Following more than a year of battles between the Northwood community and Transport for London (TfL), which wanted to build a Sainsbury's on land in Station Approach and Green Lane, plans have been scrapped and a full public consultation will take place to determine what the town wants.
TfL have this week appointed an independent company, Make-Good, to carry out a consultation with residents and stakeholders, to ascertain what sort of development is preferred.
The Save Our Northwood (SON) committee met with the TfL executive responsible for the development, Peter Elliott, and two members of Make-Good on Wednesday last week (June 4).
"This is a good start to fresh negotiations about the development," said Tony Ellis, chair of SON and Northwood Residents' Association (NRA).
"It is refreshing that TfL are actually prepared to listen to residents - and possibly a first time.
"However, I remain sceptical until the final plans are agreed. I hope that all of the residents and stakeholders will take part in the consultation so that Northwood gets the type of development that it wants."
The roads are home to more than 20 independent businesses which would have been bulldozed if proposals went ahead.
"We were told by TfL that the contract with developers Bride Hall had been terminated and that they were starting with a clean sheet of paper," said Mr Ellis.
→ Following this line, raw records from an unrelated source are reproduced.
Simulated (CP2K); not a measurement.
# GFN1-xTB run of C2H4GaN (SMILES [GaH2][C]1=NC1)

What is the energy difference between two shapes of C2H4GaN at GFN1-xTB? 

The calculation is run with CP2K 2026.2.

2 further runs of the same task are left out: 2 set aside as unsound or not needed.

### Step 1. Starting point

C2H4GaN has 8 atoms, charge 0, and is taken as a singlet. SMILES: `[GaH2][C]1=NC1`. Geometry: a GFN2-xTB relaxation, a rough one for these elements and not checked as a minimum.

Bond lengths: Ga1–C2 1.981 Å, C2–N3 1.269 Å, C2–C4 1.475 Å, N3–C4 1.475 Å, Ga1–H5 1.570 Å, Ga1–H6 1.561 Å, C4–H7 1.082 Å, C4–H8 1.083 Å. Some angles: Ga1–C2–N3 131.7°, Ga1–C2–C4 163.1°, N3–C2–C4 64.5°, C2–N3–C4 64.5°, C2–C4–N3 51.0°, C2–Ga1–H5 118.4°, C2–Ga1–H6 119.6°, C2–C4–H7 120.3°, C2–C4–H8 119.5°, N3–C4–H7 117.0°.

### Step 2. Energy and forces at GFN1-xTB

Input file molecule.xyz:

Make-Good plan to open an office in Northwood and carry out a four-month consultation to determine what the development should look like. They hope to start initial design work by the end of the year.
"TfL apologised for the crude way that they had imposed the original plans on us," he continued.
"They also confirmed that TfL has changed its policy of dealing with its non-operational estate; rather than selling sites to a developer and taking a one-off capital receipt they are now retaining ownership and developing sites themselves in order to maintain a regular income stream.
"Northwood is the first site to be developed in this way."
Mr Elliott has met with most of the affected tenants in Green Lane and Station Approach and apologised for the way the properties had been neglected.
"It is still SON's aim to preserve the integrity of the existing shops and businesses," he added.
Northwood ward councillor Scott Seaman-Digby (Con) said: "It shows the change in approach as pledged and that TfL have realigned their intentions as instructed by Boris.
"It's a positive development which I welcome albeit with caution that intentions need to be followed by positive and constructive actions and then plans."
More than 7,000 people signed a petition calling for a more 'sensitive approach' to plans, which was hand delivered to the Prime Minister in December.
In February, a meeting was held in parliament in which TfL agreed a dream U-turn and promised not to sell of the land to developers, Bride Hall.
TfL and Make-Good are holding a public meeting to explain the way forward. It will be at Emmanuel Church on Wednesday, July 2 at 8pm.